Odyssey's mission is to use spectrometers and imagers to hunt for evidence of past or present water and volcanic activity on Mars. To do this, Odyssey takes high spatial and spectral resolution images of Martian surface mineralogy and images of surface morphology using its Thermal Emission Imaging System (THEMIS). Odyssey also looks for shallow, subsurface hydrogen (as a sign of the presence of water) and is making a global map of elemental composition using a Gamma Ray Spectrometer (GRS). Another instrument, the Mars Radiation Environment Experiment (MARIE), was used to measure the radiation environment of Mars. That instrument was in use for about 18 months before failing. One other instrument aboard Odyssey is a High Energy Neutron Detector (HEND), provided by Russia.

The initial mission was concluded in August 2004. NASA has approved an extended mission through September 2008 to allow observation of year-to-year differences in phenomena like polar ice, clouds and dust storms. Odyssey also acts as a relay for communications between the Mars Explorations Rovers and Earth. About 85 percent of images and other data from NASA's twin Mars rovers, Spirit and Opportunity, have reached Earth via communications relay by Odyssey, which receives transmissions from both rovers daily. The orbiter helped analyze potential landing sites for the rovers and is doing the same for Mars Phoenix, scheduled to land on Mars in 2008.

Odyssey is also unique in that the mission has its own theme music, "Mythodea," by the Greek composer Vangelis.

Above are two images of Odyssey: the first is an enlarged photograph of Odyssey taken by the Mars Orbiter Camera aboard NASA's Mars Global Surveyor; the second is an annotated computer drawing of Odyssey at the same angle as it appears in the actual image. At the time the photo was taken, the two spacecraft were about 90 km (56 miles) apart. The camera's successful imaging of Odyssey and of the European Space Agency's Mars Express in April 2005 produced the first pictures of any spacecraft orbiting Mars ever taken by another spacecraft orbiting Mars.

Odyssey and Mars Global Surveyor are both in nearly circular, near-polar orbits. Odyssey is in an orbit slightly higher than that of Global Surveyor in order to avoid the possibility of a collision. However, the two spacecraft occasionally come as close together as 15 km (9 miles).

Mars Polar Lander/Deep Space 2

Credit: NASA

The third and final launch of the 1998-99 launch window was the Mars Polar Lander (MPL), which was part of the Mars Surveyor '98 program. MPL also carried the Deep Space 2 surface-penetrator mission to Mars, two microprobes that, like the Russian Mars '96 penetrators, were supposed to bury themselves underneath the Martian surface upon impact and take measurements.

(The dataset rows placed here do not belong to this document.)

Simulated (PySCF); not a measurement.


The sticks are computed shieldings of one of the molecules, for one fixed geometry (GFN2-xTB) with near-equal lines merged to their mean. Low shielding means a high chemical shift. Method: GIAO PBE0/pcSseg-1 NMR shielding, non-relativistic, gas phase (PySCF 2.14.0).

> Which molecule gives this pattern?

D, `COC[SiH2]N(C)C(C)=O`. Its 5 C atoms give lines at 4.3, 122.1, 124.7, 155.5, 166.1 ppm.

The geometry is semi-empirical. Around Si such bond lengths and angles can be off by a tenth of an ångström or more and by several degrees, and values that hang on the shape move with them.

MPL was to touch down on the southern polar layered terrain between 73°S and 76°S, in a region called Planum Australe, less than 1000 km from the south pole and near the edge of the carbon dioxide ice cap in Mars' late southern spring. The terrain appears to be composed of alternating layers of clean and dust-laden ice, and may represent a long-term record of the climate, as well as an important volatile reservoir. The mission had as its primary science objectives to:

Record local meteorological conditions near the martian south pole, including temperature, pressure, humidity, wind, surface frost, ground ice evolution, ice fogs, haze, and suspended dust

Analyze samples of the polar deposits for volatiles, particularly water and carbon dioxide

Dig trenches and image the interior to look for seasonal layers, and analyze soil samples for water, ice, hydrates, and other aqueously deposited minerals

Image the regional and immediate landing site surroundings for evidence of climate changes and seasonal cycles, and

Obtain multi-spectral images of local regolith to determine soil types and composition.

These goals were to be accomplished using a number of scientific instruments, including a Mars Volatiles and Climate Surveyor (MVACS) instrument package that was comprised of a robotic arm and attached camera, a mast-mounted surface stereo imager, a meteorology package and a gas analyzer. Also, a Mars Descent Imager (MARDI) was planned to capture regional views from parachute deployment at about 8 km altitude down to the landing. The Russian Space Agency provided a laser ranger (LIDAR) package for the lander, which would be used to measure dust and haze in the Martian atmosphere. A miniature microphone would also be on board to record sounds on Mars. And, as mentioned above, attached to the Lander was the Deep Space 2 microprobes, named Scott and Amundsen, which were to be deployed to fall and penetrate beneath the martian surface when the spacecraft reached Mars.

MPL and the Deep Space 2 probes were launched on a Delta 7425 rocket on January 3, 1999. After an 11-month hyperbolic transfer cruise, MPL reached Mars on December 3, 1999. A final 30 minute tracking session began at 12:45 UT (7:45 a.m. EST), and was used to determine if a final thruster correction was necessary. Final contact to retrieve data on the status of the propulsion system was made from 19:45 UT to 20:00 UT. At 20:04, 6 minutes before atmospheric entry, an 80 second thruster firing was to turn the craft to its entry orientation. The cruise stage was to be jettisoned at about 20:05 UT, and about 18 seconds later the microprobes were to be dropped from the cruise stage into the Martian atmosphere (also targeted at the southern polar layered terrain). The Lander was to make a direct entry into Mars' atmosphere at about 20:10 UT (3:10 p.m. EST). Due to a lack of communications, it is not known whether all these steps following final contact were executed, nor whether any of the descent plan took place as designed. The last telemetry from MPL was sent just prior to atmospheric entry on December 3, 1999. No further signals have been received from the Lander. The cause of this loss of communications is unknown.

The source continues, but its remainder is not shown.